Whether you’re in Mumbai or Miami, picnicking at the beach is an essential Brown community experience. Our shared flashbacks involve visions of driving to the shore in a vehicle that smells faintly of kebab sandwiches, being misted by the salty ocean, relaxing on bamboo chatais, sea water soaking aunties' sari hems and shalwar painchas, uncles dusting sand off their kids’ T-shirt “swimsuits” before the ride back home. But family outings are also rarely drama-free. There’s bickering in the car, dampened moods over forgotten tiffins, scoldings followed by disinterested adolescent eye rolls, and, lastly, the odd gender segregation. As if by nature, the men flock together to sip chai from thermoses, while the women serve and look after the kids.
In their 1993 film Bhaji on the Beach, director Gurinder Chadha and writer Meera Syal use this nostalgic experience as their canvas to engage viewers from the get-go, but the story is never without twists, heat, and a whole lot of flavor, quite like bhaji. They manage to fit a variety of serious, crucial social issues plaguing the South Asian community against the unpretentiously airy backdrop of a beach picnic.
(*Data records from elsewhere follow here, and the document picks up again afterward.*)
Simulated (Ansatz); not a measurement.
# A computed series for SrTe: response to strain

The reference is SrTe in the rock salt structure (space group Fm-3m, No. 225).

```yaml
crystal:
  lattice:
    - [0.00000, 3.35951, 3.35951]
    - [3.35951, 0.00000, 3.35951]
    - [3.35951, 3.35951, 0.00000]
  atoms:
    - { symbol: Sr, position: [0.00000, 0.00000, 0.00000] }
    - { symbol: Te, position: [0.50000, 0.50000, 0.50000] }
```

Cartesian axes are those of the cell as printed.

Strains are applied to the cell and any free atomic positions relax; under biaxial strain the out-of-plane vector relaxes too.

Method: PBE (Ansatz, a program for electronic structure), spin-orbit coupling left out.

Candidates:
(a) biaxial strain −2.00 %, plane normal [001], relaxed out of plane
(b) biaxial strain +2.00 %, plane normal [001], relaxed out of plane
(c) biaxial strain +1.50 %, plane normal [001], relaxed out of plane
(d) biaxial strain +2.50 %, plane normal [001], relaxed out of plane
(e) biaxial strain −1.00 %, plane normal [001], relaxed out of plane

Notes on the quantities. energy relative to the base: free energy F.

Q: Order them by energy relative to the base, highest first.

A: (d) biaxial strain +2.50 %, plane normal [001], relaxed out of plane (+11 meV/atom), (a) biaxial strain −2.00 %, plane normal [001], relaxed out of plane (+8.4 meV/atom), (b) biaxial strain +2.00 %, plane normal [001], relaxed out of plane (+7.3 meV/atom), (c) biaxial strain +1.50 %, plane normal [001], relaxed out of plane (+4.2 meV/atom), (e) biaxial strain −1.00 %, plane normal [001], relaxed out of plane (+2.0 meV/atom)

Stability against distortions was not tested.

In the film, a group of Punjabi women who share a neighborhood, but come from varying walks of life, embark on an all-women’s day trip — organized by local non-profit Saheli Asian Women’s Group — from Birmingham, England to Blackpool. No one, from the judgmental grandmothers to the rebellious teens on the picnic bus, knows that they’re in for more than some foil-wrapped parathas and fun in the sun. But the emotionally-charged journey reveals to them a new view of the world and the self. This is the story of what a single fleeting day of freedom can do for Brown women.